The machine

In this book, independent of the specific Rust techniques, we'll attempt to teach a kind of mechanical sympathy with the modern parallel computer. There are two model kinds of parallelism we'll touch on—concurrent memory operations and data parallelism. We'll spend most of our time in this book on concurrent memory operations, the kind of parallelism in which multiple CPUs contend to manipulate a shared, addressable memory. Data parallelism, where the CPU is able to operate with a single or multiple instructions on multiple words at a time concurrently, will be touched on, but the details are CPU specific, and the necessary intrinsics are only now becoming available in the base language as this book goes to press. Fortunately, Rust, as a systems language with modern library management, will easily allow us to pull in an appropriate library and emit the correct instructions, or we could inline the assembly ourselves.
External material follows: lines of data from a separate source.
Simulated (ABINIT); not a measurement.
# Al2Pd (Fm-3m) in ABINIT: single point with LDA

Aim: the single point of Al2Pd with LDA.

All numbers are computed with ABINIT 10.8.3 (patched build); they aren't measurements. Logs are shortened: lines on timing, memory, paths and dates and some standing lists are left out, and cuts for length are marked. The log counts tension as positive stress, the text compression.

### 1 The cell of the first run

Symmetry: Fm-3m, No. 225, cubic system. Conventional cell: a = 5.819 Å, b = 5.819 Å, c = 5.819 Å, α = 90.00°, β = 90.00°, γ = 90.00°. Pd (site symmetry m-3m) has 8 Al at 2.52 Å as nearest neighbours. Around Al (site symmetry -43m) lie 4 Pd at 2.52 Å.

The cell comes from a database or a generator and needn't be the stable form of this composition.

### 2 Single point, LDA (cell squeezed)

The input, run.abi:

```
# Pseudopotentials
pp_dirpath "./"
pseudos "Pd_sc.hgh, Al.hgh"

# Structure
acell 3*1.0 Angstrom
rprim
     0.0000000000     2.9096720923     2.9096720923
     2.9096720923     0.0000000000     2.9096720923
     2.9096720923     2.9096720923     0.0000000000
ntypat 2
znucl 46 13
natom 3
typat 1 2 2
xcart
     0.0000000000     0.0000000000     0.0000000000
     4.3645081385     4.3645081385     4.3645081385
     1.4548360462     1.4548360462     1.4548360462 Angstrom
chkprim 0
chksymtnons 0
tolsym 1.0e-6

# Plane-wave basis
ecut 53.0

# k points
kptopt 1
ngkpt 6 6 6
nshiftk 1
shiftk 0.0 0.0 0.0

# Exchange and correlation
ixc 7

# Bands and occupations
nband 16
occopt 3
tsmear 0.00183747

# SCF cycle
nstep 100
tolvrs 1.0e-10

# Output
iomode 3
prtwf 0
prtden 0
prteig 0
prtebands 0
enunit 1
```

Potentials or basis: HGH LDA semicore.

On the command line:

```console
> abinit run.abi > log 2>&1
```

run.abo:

Literature on the abstract construction of algorithms for parallel machines must choose a machine model to operate under. The parallel random access machine (PRAM) is common in the literature. In this book, we will focus on two concrete machine architectures:

• x86
• ARM

These machines were chosen because they are common and because they each have specific properties that will be important when we get to Chapter 6, Atomics – the Primitives of Synchronization. Actual machines deviate from the the PRAM model in important ways. Most obviously, actual machines have a limited number of CPUs and a bounded amount of RAM. Memory locations are not uniformly accessible from each CPU; in fact, cache hierarchies have a significant impact on the performance of computer programs. None of this is to say that PRAM is an absurd simplification, nor is this true of any other model you'll find in literature. What should be understood is that as we work, we'll need to draw lines of abstraction out of necessity, where further detail does not improve our ability to solve problems well. We also have to understand how our abstractions, suited to our own work, relate to the abstractions of others so that we can learn and share. In this book, we will concern ourselves with empirical methods for understanding our machines, involving careful measurement, examination of assembly code, and experimentation with alternative implementations. This will be combined with an abstract model of our machines, more specific to today's machines than PRAM, but still, in the details, focusing on total cache layers, cache sizes, bus speeds, microcode versions, and so forth. The reader is encouraged to add more specificity should the need arise and should they feel so emboldened.